$C^1[a,b]$ is closed in $C[a,b]$

Try building a sequence of differentiable functions, converging to $f(x) = |x|$ (say $[a, b] = [-1, 1]$).

No -- on the contrary, $C^1[a,b]$ is dense in $C[a,b]$, by the Weierstrass approximation theorem. But that's too big a gun to bring out to show that it is simply not closed.

Instead, to follow your ansatz, Karolis' suggestion is to consider $h(x)=|x|$. That's the archetypical example of a function that's continuous but not differentiable, if $0$ is an interior point of $[a,b]$ (which we can clearly assume without loss of generality).
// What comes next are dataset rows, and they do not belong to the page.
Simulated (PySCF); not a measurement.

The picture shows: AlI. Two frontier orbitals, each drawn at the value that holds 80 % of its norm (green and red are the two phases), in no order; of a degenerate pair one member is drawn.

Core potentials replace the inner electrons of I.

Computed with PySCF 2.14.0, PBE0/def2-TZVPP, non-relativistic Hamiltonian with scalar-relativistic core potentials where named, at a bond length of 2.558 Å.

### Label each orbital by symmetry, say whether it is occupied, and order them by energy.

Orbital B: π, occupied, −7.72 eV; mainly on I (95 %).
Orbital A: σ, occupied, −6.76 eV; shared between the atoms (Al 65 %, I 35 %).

We're then looking for an $\epsilon$ such that no $f$ that differs from $h$ by at most $\epsilon$ can be differentiable. If we fail in that -- in other words, if for every $\epsilon$ there is a differentiable $f$ close to $h$ -- then we have proved that $C^1[a,b]$ is not closed.

Now consider $f(x)=\sqrt{x^2+\delta}$ where $\delta$ is a small positive constant that possibly depends on $\epsilon$. Is this always differentiable? Can we made it stay within a distance of $\epsilon$ from $|x|$ by choosing $\delta$ small enough?